A lot of people want to invest in China because China has the 2nd largest economy in the world as measured by total gross domestic product and China's economy at times grows at a fast pace, especially when the Chinese government stimulates the economy with massive infrastructure spending. Unfortunately, the Chinese stock market is complex, and sometimes difficult to understand. This page will attempt to clarify how the Chinese stock market works.

China's internal markets

China has 3 major stock markets:

  • Shanghai
  • Shenzhen
  • Hong Kong

The Shanghai and Shenzhen stock exchanges represent China's "internal" stock markets. Historically, the Chinese government has wanted to isolate these markets from foreign investors, although the restrictions have been softened in recent years.

Mechanically, the way the government restricts outsiders from directly buying shares in these internal markets is by requiring Chinese companies to create special classes of common stock - some that can be owned by foreigners and some that can only be owned by Chinese. It's a concept unique to China.

Common stock shares known as "A shares" are traded in the Shanghai and Shenzhen markets and historically were only available to local Chinese investors. A shares are traded in the Chinese currency (the Renminbi).

Companies in these markets can also issue "B shares". B shares are common stock shares that are open to both Chinese mainland and foreign investors, and actually trade in a foreign currency. B shares trade in the US dollar in Shanghai and in the Hong Kong dollar in Shenzhen. Chinese citizens can buy B shares but obviously must have a foreign currency account to do so.

The B shares were supposed to be the way that foreigners would invest in Chinese companies, but the concept never really took off. Starting in the early 2000's, the Chinese government started to allow some foreign investors to buy A shares. Foreign institutional investors can buy A shares if they can qualify under one of two programs created by the Chinese government. But there are limits to these programs in terms of who can get a special license and how much they can trade on the exchanges.

But the primary way that foreigners can now buy A shares is using the "stock connect" program that exists between the Hong Kong, Shanghai and Shenzhen stock exchanges. The stock connect program started in 2014 and allows international and mainland Chinese investors to trade securities in each other's markets through the trading and clearing facilities of their home exchange. But not all A shares are included in the stock connect program, so access to A shares is still not totally open.

The Shanghai Composite Index is the most common index that outsiders use to track the Shanghai stock market. Shenzhen is the smallest of China's 3 markets, so most outsiders tend to just look at the Shanghai Composite Index to measure how well the "internal" stock markets are doing.

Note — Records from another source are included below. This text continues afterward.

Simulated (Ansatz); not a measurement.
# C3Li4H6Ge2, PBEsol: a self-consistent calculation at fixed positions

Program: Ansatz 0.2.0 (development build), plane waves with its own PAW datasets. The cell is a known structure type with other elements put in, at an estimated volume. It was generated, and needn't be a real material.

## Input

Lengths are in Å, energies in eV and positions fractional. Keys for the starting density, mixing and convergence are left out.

Keep in mind that many of the Chinese companies traded on the internal stock markets are unique, in that they are government owned, with a minority portion of their stock traded on a public stock market. This is a result of China's economic policies that are unique in the world - a blended mix of limited economic freedoms within a communist country.

Hong Kong market

Until the year 1997, Hong Kong was a British colony with a thriving local, private economy. When communist China took ownership in 1997, Hong Kong became one of the most unique places in the world, as China has allowed Hong Kong to continue most of it's previous economic policies, yet it is owned by a communist government. The Hong Kong stock market, which existed before 1997, reflects this unique history and status in the world.

The Hong Kong stock market is unique because it is made up of a combination of:

  • Companies that are incorporated in Hong Kong and considered to be "Hong Kong" companies and not "Chinese" companies
  • Hundreds of Chinese companies that have A shares listed on the internal markets that have also chosen to list "H shares" on the Hong Kong stock market
  • Hundreds of Chinese companies that are only listed on the Hong Kong stock market

Many Chinese mainland companies with A shares also list their H shares in the Hong Kong stock market. This is primarily due to the desire to allow greater access to foreign investors, as there are no restrictions as to who can buy H shares on the Hong Kong market. Note that a Chinese company cannot issue both B and H shares. B shares were supposed to be the primary way for Chinese companies to reach out to foreign investors, but it never really turned out that way. H shares have become way more popular than B shares, which in a way undermined the whole point of the B share program. It is unclear what will happen to B shares going forward. A Chinese company can convert their B shares to H shares, but apparently it is not easy.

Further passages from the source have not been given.